Frequently Asked Questions (FAQs)

How does mediation work in domestic cases?


Mediation can be very effective in domestic cases. Many times, the parties are going to be dealing with each other even after the present dispute is resolved. Having the ability and experience of working through the current dispute can help resolve those future ones even before they happen. Managing client expectations is critical to a successful domestic mediation.




How does mediation work in civil cases?


Many people assume that civil cases lack the emotion of a domestic case because they are likely only about money, but that is not true. People can be very emotionally invested in their civil case. A good mediator can help manage those emotions, so that the case can be resolved.
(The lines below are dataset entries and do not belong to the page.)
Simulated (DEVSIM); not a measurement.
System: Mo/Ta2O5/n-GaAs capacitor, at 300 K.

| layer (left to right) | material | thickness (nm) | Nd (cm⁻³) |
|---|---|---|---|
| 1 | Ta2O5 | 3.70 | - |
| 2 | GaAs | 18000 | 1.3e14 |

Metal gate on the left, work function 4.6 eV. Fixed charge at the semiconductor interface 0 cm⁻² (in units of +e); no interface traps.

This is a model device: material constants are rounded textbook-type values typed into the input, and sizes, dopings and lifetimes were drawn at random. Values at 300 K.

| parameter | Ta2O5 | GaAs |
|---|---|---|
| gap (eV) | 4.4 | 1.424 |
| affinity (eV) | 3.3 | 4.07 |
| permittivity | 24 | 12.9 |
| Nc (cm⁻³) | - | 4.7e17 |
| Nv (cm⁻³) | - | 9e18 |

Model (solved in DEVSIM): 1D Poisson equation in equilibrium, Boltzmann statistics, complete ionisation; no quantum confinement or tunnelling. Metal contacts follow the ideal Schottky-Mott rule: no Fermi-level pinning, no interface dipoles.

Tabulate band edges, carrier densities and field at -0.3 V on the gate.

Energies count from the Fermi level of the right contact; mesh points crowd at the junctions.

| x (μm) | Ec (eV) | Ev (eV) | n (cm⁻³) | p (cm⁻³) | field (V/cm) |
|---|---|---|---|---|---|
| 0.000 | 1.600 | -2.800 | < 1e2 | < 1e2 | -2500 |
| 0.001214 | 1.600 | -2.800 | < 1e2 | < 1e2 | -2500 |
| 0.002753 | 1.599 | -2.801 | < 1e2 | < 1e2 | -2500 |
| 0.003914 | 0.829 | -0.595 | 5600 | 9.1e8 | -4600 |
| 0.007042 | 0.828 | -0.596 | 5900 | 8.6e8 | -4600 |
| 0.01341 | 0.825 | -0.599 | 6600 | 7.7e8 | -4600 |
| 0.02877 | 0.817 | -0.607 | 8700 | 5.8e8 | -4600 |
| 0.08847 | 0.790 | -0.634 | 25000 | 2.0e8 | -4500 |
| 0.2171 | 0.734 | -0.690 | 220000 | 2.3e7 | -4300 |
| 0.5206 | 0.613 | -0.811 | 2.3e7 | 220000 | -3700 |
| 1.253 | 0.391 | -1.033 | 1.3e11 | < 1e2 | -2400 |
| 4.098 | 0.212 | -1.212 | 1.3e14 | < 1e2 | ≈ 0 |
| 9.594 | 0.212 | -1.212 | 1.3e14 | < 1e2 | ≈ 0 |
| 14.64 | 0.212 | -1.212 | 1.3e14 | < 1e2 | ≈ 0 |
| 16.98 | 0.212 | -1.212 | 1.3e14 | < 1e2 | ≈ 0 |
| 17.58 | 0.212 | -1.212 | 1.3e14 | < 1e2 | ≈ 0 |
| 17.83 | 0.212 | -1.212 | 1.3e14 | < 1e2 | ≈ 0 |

How does mediation work in appellate cases?


Appellate mediation can be particularly challenging in that one party has likely already experienced a victory. However, that victory may be short-lived once appealed. Parties must have a good grasp of what is likely to happen on appeal.




Can we continue a mediation to a later date if the case isn’t resolved in the first session?


Yes. Often the attorneys will continue to negotiate the case after the initial mediation session. The matters addressed at the mediation give the attorneys a framework and the ability to continue negotiating. The mediator may or may not be involved. Or, it may become apparent in the initial mediation session that something else must occur or be exchanged or discovered or explored before the parties can continue to negotiate. In which case, the mediation can resume once that happens.




How much time should I allot for a mediation?


The length of a mediation depends on many factors, such as the type and complexity of the case and the parties' experience and honest evaluation of it. But, mediation is a process. The process has to be respected and appreciated. A minimum of a half day should be allotted, but it could take a full day or more. A good mediator will be able to address the mediation as efficiently as possible.




How should I select a mediator?


Look for someone whose experience and expertise will give you the best chance of resolving your dispute. But, you should also check your potential mediator's references and reputation.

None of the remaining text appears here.